I didn’t know our overall standing, and I hadn’t watched our competition. I like to focus on blowing off steam and relaxing in-between runs at Nationals or Regionals, and I don’t calculate our points. I cooled off a bit while Miles finally napped, and put on my Steeplechase shirt. Never before has putting on a men’s t-shirt, the kind with the awkward neck and the unflattering fit, felt like such an honor before. I saw the stadium full of people ready to watch the fun finale event of Nationals, the Steeplechase run-offs (Competing for money!!! With loud music and a MC! With a crowd who are allowed to scream and cheer like crazy! With beer and drinks!). I saw my coach, my family, friends all there, ready to cheer us on. It was around 6pm, and it was sweltering hot out. I walked the course, got Miles, and we sat down next to some very agitated Shelties waiting their turns in their crates. Miles jumped a bit at the barking Shelties and the loud crowd and music. I talked to him and gave him steak. Before I knew it, it was our turn. I felt so happy. Sure, there is huge pressure not to embarrass yourself! The usual competitor never has that many people watching them run! And the course is always ridiculous for a Steeplechase in the finale — that is what makes it so entertaining. When even the best of the best struggle with it — that is how you KNOW! For the agility nerds out there — there was a 2.5x repeating threadle! And two sets of 12 weaves with tough entries! I decided to handle Miles in the way he would enjoy the most — all rear crosses. Miles was as into it as I was — and he ran fast, gave it his all, and had SO MUCH FUN! He placed second to the same fast sheltie I mentioned earlier, which was just fine with me! Miles won 2nd place in our group, and a check!!! Money! Not only that, but we were one of only 3 teams that made the run-offs from the PNW! Travelling and running that well is tough, and little Miles did it with gusto, despite his own emotional ups and downs that weekend. What a dude!

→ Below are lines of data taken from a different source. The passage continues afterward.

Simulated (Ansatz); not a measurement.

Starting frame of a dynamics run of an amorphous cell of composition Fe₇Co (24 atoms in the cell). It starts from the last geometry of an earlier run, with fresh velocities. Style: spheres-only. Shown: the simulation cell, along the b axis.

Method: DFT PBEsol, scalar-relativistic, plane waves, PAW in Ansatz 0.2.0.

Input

As I made my way back to the crating area, I saw a cluster of people around the listing of the National Event Overall Top 10’s — aka the Podium listing. They had posted the lists with podium teams in random order, so that people would know to get ready for the ceremony. I recognized some people from a one-time trial I did far away from home when visiting family. They called out to me. A girl who is on a world team yelled out to me, “Emma! Get over here!” I was surprised she remembered my name, but I guess the Welsh Terrier is pretty dang recognizable! I went over, and she said “Look!!!” I looked at the list, and saw Miles and my names. I gasped. “Is this the real list? For the Podium? No, it can’t be!? Is that true?” They all assured me it was. I must’ve asked them 10 times if it was real. Tears welled up in my eyes and I was beside myself. The group experienced the moment with me, and rang out with pleas: “Stop, I am going to cry too!” I caught my breath, thanked them, and rushed to the “traveling competitors” crating area, looking for my parents. I didn’t see them. I grabbed my phone. Three missed calls from Tracey (Tracey is an agility expert who was the judge at Miles’ first fun match, and has been with us on this journey ever since). She must’ve seen us on the list! I texted Danielle and Andrew — “don’t leave!” It was surreal… I was so exhausted, so excited, so… Everything. When a lifetime bucket list thing comes true, the kind you know is really out of your control with no guarantees, and it suddenly comes true, due to your hard, hard work and perseverance… Everything feels a mix of melty and way overtired and hot and stunned and…. Ecstatic.
Miles and I stood on the podium, 9th place for our competitive class. I stood up there feeling faint. Tracey presented me with our ribbon, and she was teary-eyed. She gave me a huge hug. I couldn’t believe it.